Case ID: ad3d_40/html/0290-01.html
Source: Caselaw Access Project
Author: {"author": "", "license": "Public Domain", "url": "https://static.case.law/"}
Date Created: 2024-08-24T03:29:51.129683

The People of the State of New York, Respondent, v Carl Watkins, Appellant.
    [837 NYS2d 7]
   Judgment, Supreme Court, New York County (Micki A. Scherer, J., on CPL 190.50 [5] dismissal motion; Jeffrey M. Atlas, J., at suppression hearing; Edward J. McLaughlin, J., at jury trial and sentence), rendered March 30, 2004, convicting defendant of two counts each of burglary in the second degree, attempted burglary in the second degree and criminal possession of stolen property in the fifth degree, and sentencing him, as a persistent violent felony offender, to an aggregate term of 20 years to life, unanimously affirmed.
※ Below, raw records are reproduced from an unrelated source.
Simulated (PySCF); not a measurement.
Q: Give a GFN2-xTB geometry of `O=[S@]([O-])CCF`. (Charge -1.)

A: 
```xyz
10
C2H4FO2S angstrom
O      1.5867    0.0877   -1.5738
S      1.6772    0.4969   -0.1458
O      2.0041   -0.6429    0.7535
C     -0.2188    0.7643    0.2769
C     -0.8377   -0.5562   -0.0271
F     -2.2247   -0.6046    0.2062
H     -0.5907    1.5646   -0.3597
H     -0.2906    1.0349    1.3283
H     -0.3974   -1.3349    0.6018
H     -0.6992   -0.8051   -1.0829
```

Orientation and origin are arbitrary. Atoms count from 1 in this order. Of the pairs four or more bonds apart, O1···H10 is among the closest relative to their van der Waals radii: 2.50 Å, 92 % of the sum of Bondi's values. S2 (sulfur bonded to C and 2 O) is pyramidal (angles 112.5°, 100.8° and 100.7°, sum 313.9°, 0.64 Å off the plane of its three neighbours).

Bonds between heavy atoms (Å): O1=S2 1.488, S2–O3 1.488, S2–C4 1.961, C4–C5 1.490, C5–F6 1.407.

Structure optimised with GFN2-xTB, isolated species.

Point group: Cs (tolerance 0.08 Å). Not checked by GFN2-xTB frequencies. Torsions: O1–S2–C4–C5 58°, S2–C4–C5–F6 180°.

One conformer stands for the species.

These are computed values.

The People did not deprive defendant of his right to testify before the grand jury. The record supports the motion court’s conclusion that defense counsel’s actions were not diligent in arranging for her client’s grand jury appearance. Counsel failed to return calls to the prosecutor; failed to call the prosecutor promptly after confirming that defendant wanted to testify; called the prosecutor’s office to leave a message only after she had received a message indicating that the prosecutor was no longer at her office, but was on her way to the grand jury; and inexplicably waited in a courtroom, questioning clerks about the prosecutor’s actions, knowing full well that the prosecutor had left the message that she was on her way to the grand jury. Under these circumstances, we conclude that the prosecutor’s considerable and repeated efforts to contact defense counsel, even going so far as postponing the grand jury presentation on two occasions, more than met the People’s statutory obligation to provide defendant with a reasonable and meaningful opportunity to testify before the grand jury. Moreover, in our view, defense counsel’s deliberately dilatory and evasive conduct was nothing more than a blatant attempt to use the People’s obligations under CPL 190.50 as an opportunity for gamesmanship, conduct of which we strongly disapprove (People v Crisp, 246 AD2d 84, 86-87 [1998], lv dismissed 93 NY2d 898 [1999]; see also People v Edwards, 283 AD2d 219 [2001], lv denied 96 NY2d 918 [2001]). Nor do counsel’s failures entitle defendant to a new trial on the ground of ineffective assistance (see People v Wiggins, 89 NY2d 872, 873 [1996]).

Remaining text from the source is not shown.